Vagabonding over, now what?

I know I’ve been dwelling on my transition phase for the last few or more posts. But it’s only really been over a month; yes, I’m allowing myself full grievance time. I’m still questioning my move back to Dubai, still wondering whether my career is as important as I thought it was.

I was speaking to an aunt the other day, and she said to me: “A career isn’t as important as being self-sufficient.” But I was self-sufficient living in Madrid and vagabonding around Europe. I didn’t worry about recession, redundancy, or need for security. So was teaching English in Madrid as bad as sitting at a desk all day coming up with marketing strategy?

I guess I’m having a bad day. I enjoy my new job, but wish I had the liberty of not staying at my desk all day; as long as the work gets done, does it matter? Maybe then I can work from Thailand? Ok, I’m pushing it.

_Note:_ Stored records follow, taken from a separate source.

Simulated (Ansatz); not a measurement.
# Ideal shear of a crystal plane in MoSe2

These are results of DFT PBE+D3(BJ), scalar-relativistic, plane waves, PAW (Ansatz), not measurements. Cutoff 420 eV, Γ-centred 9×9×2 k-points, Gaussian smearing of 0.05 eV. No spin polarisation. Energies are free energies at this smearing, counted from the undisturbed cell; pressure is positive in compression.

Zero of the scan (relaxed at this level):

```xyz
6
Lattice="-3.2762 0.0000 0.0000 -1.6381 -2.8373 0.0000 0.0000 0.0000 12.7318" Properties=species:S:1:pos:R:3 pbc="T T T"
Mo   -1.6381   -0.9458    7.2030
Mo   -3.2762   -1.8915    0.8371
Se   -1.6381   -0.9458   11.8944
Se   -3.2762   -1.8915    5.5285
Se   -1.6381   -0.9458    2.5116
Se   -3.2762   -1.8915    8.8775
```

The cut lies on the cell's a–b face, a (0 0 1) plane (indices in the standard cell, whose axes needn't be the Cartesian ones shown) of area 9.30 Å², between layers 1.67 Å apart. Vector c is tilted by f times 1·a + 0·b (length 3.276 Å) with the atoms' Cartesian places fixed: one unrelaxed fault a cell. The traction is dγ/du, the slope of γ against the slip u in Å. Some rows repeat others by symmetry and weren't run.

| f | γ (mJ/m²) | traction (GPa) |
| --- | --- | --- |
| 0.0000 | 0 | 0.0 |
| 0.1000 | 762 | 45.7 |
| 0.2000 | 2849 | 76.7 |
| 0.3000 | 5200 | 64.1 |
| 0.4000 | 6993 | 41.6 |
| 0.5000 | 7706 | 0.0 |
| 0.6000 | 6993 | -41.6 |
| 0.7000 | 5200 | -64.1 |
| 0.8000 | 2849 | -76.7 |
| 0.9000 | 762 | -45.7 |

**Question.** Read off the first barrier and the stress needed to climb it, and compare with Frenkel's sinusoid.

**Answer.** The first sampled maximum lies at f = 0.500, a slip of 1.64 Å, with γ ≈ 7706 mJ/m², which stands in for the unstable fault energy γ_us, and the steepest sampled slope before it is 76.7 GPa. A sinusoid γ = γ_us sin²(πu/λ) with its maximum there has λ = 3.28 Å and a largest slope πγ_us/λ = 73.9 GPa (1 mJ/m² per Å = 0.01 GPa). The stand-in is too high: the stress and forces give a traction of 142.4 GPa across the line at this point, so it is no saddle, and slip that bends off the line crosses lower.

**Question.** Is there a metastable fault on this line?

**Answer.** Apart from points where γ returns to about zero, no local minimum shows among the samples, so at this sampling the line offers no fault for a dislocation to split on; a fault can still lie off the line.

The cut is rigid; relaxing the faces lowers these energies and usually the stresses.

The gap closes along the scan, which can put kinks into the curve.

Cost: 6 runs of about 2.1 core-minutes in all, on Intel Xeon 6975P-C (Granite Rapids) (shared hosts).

I’m also thinking about my life goals for this year. When I was on the road, I was on such a high that I felt no need to have specific goals. This year, I want to visit a new country, learn Arabic, and move out of my parents house. I think I need such goals to keep my life interesting.

I truly hope this is not the end of vagabonding in my life. I’ve left it all once, I can do it again. However, I do know that I need to give my “corporate” life a chance before I make any other decisions.

On that note, I’m still reading post-vagabonding stuff. Although the author of this piece is not done with his travels, it’s a good read at AlmostFearless. Happy Tuesday.

Posted by | Comments (4)  | January 20, 2009
Category: General


4 Responses to “Vagabonding over, now what?”

  1. Liv Says:

    Abha, I’m sorry to hear that readjusting is a little strange right now. Career is important, though – and from your earlier posts, it sounded as though teaching English wasn’t fulfilling you. Wouldn’t it be great to have it all … career and vagabonding? Some people seem to have done it, so it’s apparently possible but I guess there has to be some “off” time or some “preparation” time.

    It can’t be the end of the vagabonding. As you said, you’ve done it once and you’ll do it again. But just take it easy for a while – that’s okay, too. At least I hope ….

  2. Christine Gilbert Says:

    Hi Abha,

    Thanks for the shout out! I’m a “she” though 🙂

  3. jquaglia Says:

    Abha, I always enjoy your perspective, because I feel I can relate. The difference is one thing: you have gone vagabonding.

    While I must admit that I am quite passionate about the subject, I have yet to make it happen for myself. I think I will get there someday–maybe not to the extent of some of the accomplished travelers on this site–but vagabonding to some extent. I would like to find a way to make it part of my career and life as I move forward (don’t we all).

    Anyways, what I mean to say is that I think of vagabonding kind of like a great relationship ending and the old saying “I’d rather have loved and lost than never to have loved at all.” While cliche maybe, it’s a lot like vagabonding. You can always work up the energy and prioritize your life to go vagabonding again, but it will be different. Those experiences you had are now gone but with you in memory forever, like a great relationship now gone.

    Don’t mean to discourage you from pursuing it further, but also don’t forget to appreciate the time and experiences you had on the road. Having done it is a huge accomplishment many people dream about but not many achieve.

  4. Abha Says:

    Liv and jquaglia: Thank you for your comments, I’m sorry it’s taken me a while to post back on here. I’m doing much better, thanks. As you said, Liv, it would be great to have it all, till then you can always go vagabonding again.

    Jquaglia: What are you waiting for! JUST DO IT. I promise you, you will not regret a second.